Avoid crash when reading corrupt data from document terms db
ClosedPublic

Authored by bruns on Apr 8 2018, 2:48 PM.

Details

Summary

The terms db contains terms, where each terms is stored independently
(terminated with 0), or as a suffix to the previous term (terminated with
1).
In case of corrupted data, the first terminator seen may be a 1, which
leads to a crash when trying to access the previous term with
QVector<>::last().
Show a debug message, to give a hint about the bad data, which can be
fixed by reindexing the relevant file.

BUG: 392878
CCBUG: 392877

Test Plan

Corrupt the database
Run balooshow -x <affected file(s)>

Diff Detail

Repository
R293 Baloo
Lint
Automatic diff as part of commit; lint not applicable.
Unit
Automatic diff as part of commit; unit tests not applicable.
bruns created this revision.Apr 8 2018, 2:48 PM
Restricted Application added projects: Frameworks, Baloo. · View Herald TranscriptApr 8 2018, 2:48 PM
Restricted Application added a subscriber: Frameworks. · View Herald Transcript
bruns requested review of this revision.Apr 8 2018, 2:48 PM

Corrupt the database

As described in BUG: 392877?

bruns added a comment.Apr 18 2018, 2:27 AM

Corrupt the database

As described in BUG: 392877?

yes.

bruns added a comment.May 15 2018, 2:38 PM

Kind request to review ...

Restricted Application added a subscriber: kde-frameworks-devel. · View Herald TranscriptMay 15 2018, 2:38 PM

If there is noone willing to review, I will push this tomorrow

dhaumann accepted this revision.May 29 2018, 2:28 AM
dhaumann added a subscriber: dhaumann.

If the format is really such that a term must appear before any Suffix, then this patch is already better that before.

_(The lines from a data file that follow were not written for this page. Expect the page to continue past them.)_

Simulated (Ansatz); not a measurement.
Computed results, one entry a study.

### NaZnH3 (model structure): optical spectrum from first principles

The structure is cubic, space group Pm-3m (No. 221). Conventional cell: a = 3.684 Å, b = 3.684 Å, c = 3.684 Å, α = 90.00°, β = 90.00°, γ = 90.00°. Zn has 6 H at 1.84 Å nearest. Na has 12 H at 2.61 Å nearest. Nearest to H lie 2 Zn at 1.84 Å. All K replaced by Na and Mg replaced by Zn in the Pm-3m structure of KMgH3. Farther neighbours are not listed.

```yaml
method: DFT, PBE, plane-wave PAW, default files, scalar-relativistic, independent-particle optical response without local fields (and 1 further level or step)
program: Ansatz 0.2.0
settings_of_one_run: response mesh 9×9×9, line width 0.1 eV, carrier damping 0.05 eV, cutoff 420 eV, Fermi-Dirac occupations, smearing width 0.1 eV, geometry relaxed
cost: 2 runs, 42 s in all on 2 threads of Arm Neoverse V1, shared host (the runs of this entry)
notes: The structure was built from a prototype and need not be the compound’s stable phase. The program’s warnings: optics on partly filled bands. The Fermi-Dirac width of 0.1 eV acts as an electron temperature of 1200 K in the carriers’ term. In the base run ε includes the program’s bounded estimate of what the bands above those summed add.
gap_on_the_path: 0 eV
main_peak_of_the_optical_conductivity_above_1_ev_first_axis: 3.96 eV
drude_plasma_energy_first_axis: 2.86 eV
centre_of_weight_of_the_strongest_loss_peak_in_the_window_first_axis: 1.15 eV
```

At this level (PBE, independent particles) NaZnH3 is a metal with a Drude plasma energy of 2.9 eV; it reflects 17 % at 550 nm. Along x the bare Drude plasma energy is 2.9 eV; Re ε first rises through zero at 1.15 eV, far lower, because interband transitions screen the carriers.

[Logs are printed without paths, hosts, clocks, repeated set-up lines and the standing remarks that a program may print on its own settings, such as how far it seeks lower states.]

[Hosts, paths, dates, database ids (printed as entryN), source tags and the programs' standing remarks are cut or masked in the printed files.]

Could it happen to have e.g.: a\0b1c1

If so, this code would extend the Suffix b with Suffix c. Would that be correct? Or can that never happen? Or should c be a Suffix for a? If so, this code should be improved.

This revision is now accepted and ready to land.May 29 2018, 2:28 AM

If the format is really such that a term must appear before any Suffix, then this patch is already better that before.

Could it happen to have e.g.: a\0b1c1

If so, this code would extend the Suffix b with Suffix c. Would that be correct? Or can that never happen? Or should c be a Suffix for a? If so, this code should be improved.

a\x00b\x01c\x01 would be decoded as "a", "ab", "abc".

"the", "their", "theirs", "there" is encoded as "the\x00ir\x01s\x01there\x00".

Ok, then please commit.

dhaumann added inline comments.May 29 2018, 12:46 PM
src/engine/documentdb.cpp
101

Ah, maybe this should be a qWarning()? Feel free to decide as you wish.

This revision was automatically updated to reflect the committed changes.